Monday, June 20, 2011

Pondering

I'm supposed to be doing homework.

But I haven't written in this blog for a while and I have something brief that's been on my mind.

Do you give yourself permission to free write?

Every once in a while, when I have the urge to write and either my current projects aren't turning out or I don't have a project (like now), I write something random. And these pieces all start with random questions.

They always end up being pertinent, either in a new or an existing story.

A couple days ago I wrote two pages on the early days of marriage between Basilie and Étienne. I was thinking about their sex life 20 years ago, but it turned out that I wrote a nugget that showed me his feelings when he found out she was pregnant the first time. I felt something for these two I had never felt before.
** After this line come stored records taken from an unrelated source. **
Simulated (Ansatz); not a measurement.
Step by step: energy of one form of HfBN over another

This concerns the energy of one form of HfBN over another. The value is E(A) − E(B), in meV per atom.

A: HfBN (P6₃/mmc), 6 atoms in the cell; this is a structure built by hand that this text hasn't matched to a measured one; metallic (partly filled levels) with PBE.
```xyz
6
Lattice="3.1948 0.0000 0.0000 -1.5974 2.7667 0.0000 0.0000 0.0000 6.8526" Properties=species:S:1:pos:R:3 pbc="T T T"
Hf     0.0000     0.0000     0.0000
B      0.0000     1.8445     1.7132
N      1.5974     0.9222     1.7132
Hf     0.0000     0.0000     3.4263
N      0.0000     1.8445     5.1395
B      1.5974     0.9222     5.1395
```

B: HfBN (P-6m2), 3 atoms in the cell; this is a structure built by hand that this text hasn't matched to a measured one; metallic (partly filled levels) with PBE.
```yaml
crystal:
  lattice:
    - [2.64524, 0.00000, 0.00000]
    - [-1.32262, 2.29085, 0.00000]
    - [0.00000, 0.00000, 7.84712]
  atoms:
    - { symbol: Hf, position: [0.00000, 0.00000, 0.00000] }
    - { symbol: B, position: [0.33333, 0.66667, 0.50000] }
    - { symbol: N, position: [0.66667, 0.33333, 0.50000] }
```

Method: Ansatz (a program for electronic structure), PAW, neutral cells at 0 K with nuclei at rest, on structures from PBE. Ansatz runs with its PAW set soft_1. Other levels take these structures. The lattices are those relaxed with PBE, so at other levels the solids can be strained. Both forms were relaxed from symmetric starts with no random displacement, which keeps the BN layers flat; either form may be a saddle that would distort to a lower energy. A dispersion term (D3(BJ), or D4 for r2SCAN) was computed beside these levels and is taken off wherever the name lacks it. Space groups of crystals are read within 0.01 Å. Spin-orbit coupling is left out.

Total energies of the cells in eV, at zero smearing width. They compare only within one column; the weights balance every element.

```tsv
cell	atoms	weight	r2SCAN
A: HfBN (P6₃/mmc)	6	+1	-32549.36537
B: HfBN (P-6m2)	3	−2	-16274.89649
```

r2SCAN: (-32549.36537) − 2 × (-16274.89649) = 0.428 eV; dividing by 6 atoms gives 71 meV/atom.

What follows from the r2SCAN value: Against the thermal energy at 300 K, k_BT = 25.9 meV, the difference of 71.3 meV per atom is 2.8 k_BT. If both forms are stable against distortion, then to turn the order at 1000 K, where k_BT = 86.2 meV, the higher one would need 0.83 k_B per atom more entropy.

I have two more questions running around in my brain:
  1. If Étienne and Basilie had met before they met as I say they did, when he was 18 and she was 20, what would the encounter be and where? As if they ran into each other as strangers but never knew... what happened? Was it in a museum? A store? What did they think of each other?
  2. My secondary character of Jules the Chef... Need to explore his backstory. What was his life like in the immediate months before he enters my story?

Monday, June 6, 2011

Formulas

My brain is writing fiction even if my fingers are trying political theory. I have my first political theory paper due this week and my daughter's dance recital, the dentist and work. I'm not sleeping well, and I'm still recovering from not eating last month so I must admit, I'm tired.

My husband and I have been reading some books. We both started the Dresden Files, which my husband has committed to finishing the series and I'm more or less done after book two. I had series because they get so formulaic. The supernatural mythology in these books is what's fabulous but I've already sensed the formula. Murder + make wizard detective the prime suspect + put him in mortal danger so he has to solve the crime quickly and almost get killed doing it. What changes in each book is the supernatural creature. Which the author (Jim Butcher?) does a fabulous job constructing, I must say. But I'm bored as soon as I predict the formula because that tells me what's going to happen next.

Think about formula in the things you read or write. Do you read series? If so, is there a formula to that author's work?